Film: Ad Astra (2019)
Stars: Brad Pitt, Tommy Lee Jones, Ruth Negga, Liv Tyler, Donald Sutherland
Director: James Gray
Oscar History: 1 nomination (Best Sound Mixing)
Snap Judgment Ranking: 5/5 stars
In recent years, we've seen a plethora of space epics that take place closer to home. Gone are film franchises (well, not gone, but alongside of in this case) like Star Wars and Star Trek, where we are venturing into galaxies unknown, and instead we see movies like Gravity, The Martian, and First Man, films that take place right outside of our front door, and feel within reach. Ad Astra is another installment in such a trend, but it still manages to take us to worlds' unknown. A film whose focus is on finding ourselves as we venture into the furthest corners of the solar system, Ad Astra is a gargantuan movie, one that feels like James Gray has crossed paths between the best of Christopher Nolan and the most coherent of Terrence Malick, to come out a provocative case study of one man's obsession with the truth, and another's need to observe the world he's been given.

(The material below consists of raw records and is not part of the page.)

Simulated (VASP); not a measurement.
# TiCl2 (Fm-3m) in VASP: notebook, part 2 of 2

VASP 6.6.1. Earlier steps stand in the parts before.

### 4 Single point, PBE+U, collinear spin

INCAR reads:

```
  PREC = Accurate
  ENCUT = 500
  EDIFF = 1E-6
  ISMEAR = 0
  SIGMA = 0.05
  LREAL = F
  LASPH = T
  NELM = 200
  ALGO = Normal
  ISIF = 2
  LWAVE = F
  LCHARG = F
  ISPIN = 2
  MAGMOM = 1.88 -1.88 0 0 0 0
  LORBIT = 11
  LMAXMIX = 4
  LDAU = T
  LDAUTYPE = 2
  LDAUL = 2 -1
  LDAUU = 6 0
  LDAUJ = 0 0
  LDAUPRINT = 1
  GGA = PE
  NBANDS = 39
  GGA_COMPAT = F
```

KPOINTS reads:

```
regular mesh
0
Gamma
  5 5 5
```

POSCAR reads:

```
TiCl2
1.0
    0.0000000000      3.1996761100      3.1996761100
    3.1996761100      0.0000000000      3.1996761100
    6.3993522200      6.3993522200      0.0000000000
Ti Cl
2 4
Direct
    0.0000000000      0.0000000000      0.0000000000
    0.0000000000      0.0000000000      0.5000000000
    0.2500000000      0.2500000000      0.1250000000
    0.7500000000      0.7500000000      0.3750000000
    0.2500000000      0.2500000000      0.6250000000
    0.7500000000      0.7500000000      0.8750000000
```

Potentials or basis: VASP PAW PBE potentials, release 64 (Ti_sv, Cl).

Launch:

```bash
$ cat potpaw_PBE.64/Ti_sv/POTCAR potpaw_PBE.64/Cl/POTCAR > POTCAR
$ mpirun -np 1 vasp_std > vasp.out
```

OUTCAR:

(Spoilers Ahead) Roy McBride (Pitt) is the son of space legend Clifford McBride (Jones), a hero of the space age who when Roy was young, went off into space to try and find extraterrestrial life, but ultimately was lost, never to return evidence of such an encounter. Years later, his son has followed into his footsteps, and is convinced by the government that his father is not, in fact, presumed dead, but still alive, at the outskirts of the solar system. His ship is potentially causing surges back on earth, which are threatening all human life. Roy must go to Mars to launch communication to his father, in a vain hope to stop him (or let him know that he is still alive and needs to be stopped). However, Roy decides to go all the way to Neptune to meet his father, in the process becoming part of a solo mission after all of the people onboard attack him on command's orders. Once he reaches Neptune, he discovers that his father was not a hero, but a man driven mad by loneliness who killed his entire crew, and despite years at the periphery of space, has not given up hope of finding alien life in the universe. Roy tries to rescue Cliff, but Cliff doesn't want to be rescued and face what he left behind, and admits he never really cared about any of it, including Roy. Roy lets his father physically and metaphorically go, and stops the surges, with him eventually returning to earth to share his father's data, that there is no other intelligent life in the universe, and reconnects with his estranged wife Eva (Tyler).
This is the basic plot of Ad Astra, but it's a film that's hard to summarize into just simple pieces, as the best moments of Gray's epic are actually just tiny little chapters in the film that show what life is like in a world where Earth, the Moon, and Mars are actually connected, and not just three different rocks orbiting the sun. The scene where lunar rovers try to kill Roy for simply driving over their share of the moon, seemingly for no other reason than territorial violence, speaks to man's need to constantly control, even in the most remote of places. And the shocking, bloody sequence with the baboons literally floating around in space, having murdered & overpowered the astronauts of their scientific expedition, is jaw-dropping in its intensity (and scary as hell). Gray's film is gorgeous, but it also gives us a look at how alien worlds will still be so distant from our own. The film's central tenet, at least in terms of Tommy Lee Jones's character, is the question of whether life exists beyond our planet; Gray shows here that even if it does, it will still feel out-of-reach and alien, impossible for us to properly connect with it.
The final scenes with Pitt & Jones are probably the best. Pitt, so good at letting his gorgeous, expressive eyes and face do the talking for him with introverted characters, watches as the man he has modeled his whole life around falls apart before him, his stony visage crumbling as we learn he's a person who couldn't handle failure, or at least the answer "no" to his life's mission. Jones is only in a small scene, but he's perfectly cast as Cliff, a man who couldn't handle the idea that all of space was just vast & cavernous, not filled with other creatures like himself. Gray's message with Ad Astra is ultimately one of hope in showing it is Roy, not Cliff, who must continue on after this journey, even though Cliff's is the quest we as humans are obsessed with knowing. Roy is there to show us that what we have on earth is precious enough that we should protect that even if it means that we don't know the answers of the universe. It's an optimistic moment for a man who has not allowed himself any sort of emotion; everything you want in life is right here, you just need to allow yourself the vulnerability to find it. Ad Astra is a gorgeous, sumptuous feast, but it's also about two men's journeys into the unknown, and the strength to come back not knowing the answers to the questions you sought to learn.